This lemma can be proved by induction on \(n\), but we omit the proof here.
Thus, if we can design a subtest that given \(\ket{\pi_x}\), can make single-qubit measurements to \(\ket{\pi_x}\) and reject with probability at least \(\mathrm{err}_x\), all while accepting when \(\ket{\pi}=\ket{\mu}\), then our single-copy tester will have the following guarantees:
- If \(\ket{\mu}=\ket{\pi}\), then the algorithm always accepts.

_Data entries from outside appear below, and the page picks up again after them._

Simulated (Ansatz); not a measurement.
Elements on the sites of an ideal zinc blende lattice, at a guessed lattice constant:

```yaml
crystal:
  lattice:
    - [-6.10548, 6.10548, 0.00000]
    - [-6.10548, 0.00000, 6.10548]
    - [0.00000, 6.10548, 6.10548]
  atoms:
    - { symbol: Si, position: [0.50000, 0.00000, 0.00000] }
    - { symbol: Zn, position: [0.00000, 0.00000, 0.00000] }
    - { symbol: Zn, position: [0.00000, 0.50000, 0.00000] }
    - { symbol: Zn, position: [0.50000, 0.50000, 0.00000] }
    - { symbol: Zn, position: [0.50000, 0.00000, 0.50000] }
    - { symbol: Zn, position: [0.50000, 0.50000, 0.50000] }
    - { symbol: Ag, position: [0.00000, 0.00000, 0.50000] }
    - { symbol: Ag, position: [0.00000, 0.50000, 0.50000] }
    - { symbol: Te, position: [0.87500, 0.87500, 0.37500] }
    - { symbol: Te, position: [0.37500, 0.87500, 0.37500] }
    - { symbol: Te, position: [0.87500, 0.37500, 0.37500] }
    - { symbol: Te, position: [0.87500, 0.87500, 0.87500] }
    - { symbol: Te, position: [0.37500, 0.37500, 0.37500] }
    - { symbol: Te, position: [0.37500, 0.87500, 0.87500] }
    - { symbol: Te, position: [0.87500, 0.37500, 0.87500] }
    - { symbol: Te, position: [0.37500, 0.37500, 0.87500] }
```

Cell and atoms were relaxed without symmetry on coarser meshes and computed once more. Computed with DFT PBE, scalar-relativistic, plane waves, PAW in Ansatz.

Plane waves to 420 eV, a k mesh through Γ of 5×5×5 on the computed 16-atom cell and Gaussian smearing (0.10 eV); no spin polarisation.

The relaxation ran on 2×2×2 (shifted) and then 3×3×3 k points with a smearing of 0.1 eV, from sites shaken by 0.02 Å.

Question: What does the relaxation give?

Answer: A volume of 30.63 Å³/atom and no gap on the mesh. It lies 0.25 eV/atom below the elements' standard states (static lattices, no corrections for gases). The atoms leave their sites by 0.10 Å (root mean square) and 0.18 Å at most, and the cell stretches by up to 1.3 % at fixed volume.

- If \(1-|\braket{\mu|\pi}|^2 \geq \epsilon\) then the algorithm rejects with probability at least \(\epsilon/n\), since $$\mathbf{Pr}[\text{reject}]= \mathbb{E}_x[\mathbf{Pr}[\text{reject}|x]] \geq \mathbb{E}_x[\mathrm{err}_x] \geq \epsilon/n.$$
Repeating this test on \(O(n/\epsilon)\) copies and accepting if and only if all testers accept would then complete the proof of Theorem 1. So let’s get to designing the subtest.
The Subtest
Recall that we want to give a subtest that does the following, given a description of an \(n-k+1\)-qubit state $$\ket{\mu_x}=\ket{0}\otimes u_{x0} + \ket{1}\otimes u_{x1}$$ and a single copy of another state $$\ket{\pi_x}=\ket{0}\otimes v_{x0} + \ket{1}\otimes v_{x1},$$ makes single-qubit measurements to the copy of \(\ket{\pi_x}\) and:
- If \(|\braket{\mu_x|\pi_x}|^2=1\) then the subtest should always accept.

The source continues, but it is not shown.